Manage collections of different types with GCstar

Collector's Item

Article from Issue 164/2014
Author(s):

If you have a passion for collecting things, the smart GCstar tool can help you keep track of your treasures.

From license plates and lunch boxes to movies and magazines: Ultimately, you can collect virtually anything. However, as time passes, particularly zealous collectors often lose track of which treasures their collection includes and which are still missing. To avoid this situation, you only need two things: Linux and the GCstar collection management tool.

GCstar can be found in the repositories of most distributions and thus easily installed on your hard disk with just a few mouse clicks. If the distribution you are using does not include GCstar, you can find the source code for the program, including detailed installation instructions, on the website [1]. After completing the install, you can find the GCstar program and launcher under the Office submenu.

Well Prepared

When the software is first launched, it asks what kind of collection you want to manage. To do this, GCstar opens a selection list with a number of predefined collection types (Figure 1). If you cannot find your collection genre in the templates, you can design your own structure by pressing the New collection type button. Then, in an uncluttered window, you can create a matching database.

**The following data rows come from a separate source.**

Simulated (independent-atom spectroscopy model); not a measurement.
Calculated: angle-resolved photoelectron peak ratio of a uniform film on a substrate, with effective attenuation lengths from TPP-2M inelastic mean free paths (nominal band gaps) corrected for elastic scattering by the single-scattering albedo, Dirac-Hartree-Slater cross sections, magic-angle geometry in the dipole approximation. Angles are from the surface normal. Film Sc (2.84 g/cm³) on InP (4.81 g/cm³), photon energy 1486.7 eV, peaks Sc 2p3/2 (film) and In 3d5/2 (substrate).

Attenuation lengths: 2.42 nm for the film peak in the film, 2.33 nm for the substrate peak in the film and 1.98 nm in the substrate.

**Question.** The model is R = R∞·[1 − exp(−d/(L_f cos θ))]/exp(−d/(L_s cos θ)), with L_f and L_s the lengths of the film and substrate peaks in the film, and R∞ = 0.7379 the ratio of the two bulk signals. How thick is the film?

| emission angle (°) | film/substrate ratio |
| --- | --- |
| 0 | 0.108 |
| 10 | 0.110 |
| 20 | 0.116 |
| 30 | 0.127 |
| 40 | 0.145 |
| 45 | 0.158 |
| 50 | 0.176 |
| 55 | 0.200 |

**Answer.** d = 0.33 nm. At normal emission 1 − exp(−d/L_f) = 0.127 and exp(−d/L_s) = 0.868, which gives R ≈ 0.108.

Figure 1: GCstar comes with templates for various types of collections.

All predefined types already have an individual database structure, so you can just start typing. For example, you can add a Movies collection record to the system by enabling the existing template. GCstar points out, in a somewhat convoluted way, that you should respect the intellectual property rights of third parties and then displays two horizontal menu and button bars at the top of the screen with various management and navigation options.

After pressing the + Add Movie button, you can enter the first movie. To let you do this, the software opens the existing database structure with the individual fields in the right panel of the program window, while the panel on the left shows you the movies you have already entered in a list view. To keep the view from becoming too confusing, the developers have divided the database into different categories. In the program window, these are represented by the tabs General, Details, Lending, and Tags.

Start by entering the movie title in the General tab's input box containing New movie. Then, press the Fetch Information button on the right to search the Internet. GCstar queries several online databases for the title you entered and displays the result in another small window.

After fetching the information from the chosen database, select one of the proposals and click OK to add the corresponding data to your database; if available, this information includes a synopsis and other relevant data, such as the release date, director, running time, and age rating where appropriate. If multiple editions of the same movie exist, you can use the preview feature to show the individual editions and then select the correct one (Figure 2).

Figure 2: James Bond is happy to be integrated with GCstar.

To help you select an online source, GCstar offers a large number of international databases. You can access the selection menu by pressing the wrench or sliders icon (Set your preferences) in the toolbar. In the Preferences window, now select the Internet tab on the left and open the selection box Site to retrieve data from in the Data import section.

If you set the option Ask (All sites) here, the software provides you with a list of existing online databases when you access a movie title via the Fetch Information button. GCstar also displays the language, so you can easily choose the right source(s). If you want to make one of the data sources your default for Internet searches, just check the Use selected site for future searches box.

After downloading the information, you can manually enter any missing information – such as the age rating, the genre, and the movie's country of origin. Once you have completed the data, save the database by pressing the floppy disk button (Save) and specifying the path and file name.

Audio Tracks and Subtitles

Recent movies produced abroad usually come with several audio tracks on the DVD or Blu-ray disk. Additionally, the disks often have subtitle tracks in addition to audio-synchronization in different languages. To record this data in the collection management tool, you need to enter the appropriate subtitle and language variants in GCstar.

Just change to the Details tab in the program window and expand the Languages line. Then, you can enter the relevant data in the Audio and Subtitles fields. Similarly, you can make entries below Country and Genre in the General tab – many online databases do not provide this information. GCstar applies the data without having to press Save.

Play

You can link movie files on the hard disk or other storage media with GCstar and play them directly from within the software. To begin playing the movie in GCstar, change to the Details tab and press Select File to the right of the Video file input field. Then, select the desired video file in the file browser. Next, press the Play button on the right to view the movie. If nothing happens, you might have a problem with the configuration of your movie player software.

Because GCstar accesses third-party programs to play media, you need to link the movie player you use with the software. To do this, open the Preferences menu again and in the Paths tab select the entry Override default programs. Pressing the Set Programs button opens another window in which you define the corresponding viewers or players for each media type (Figure  3).

Figure 3: You need to link the player software separately with GCstar for seamless content playback.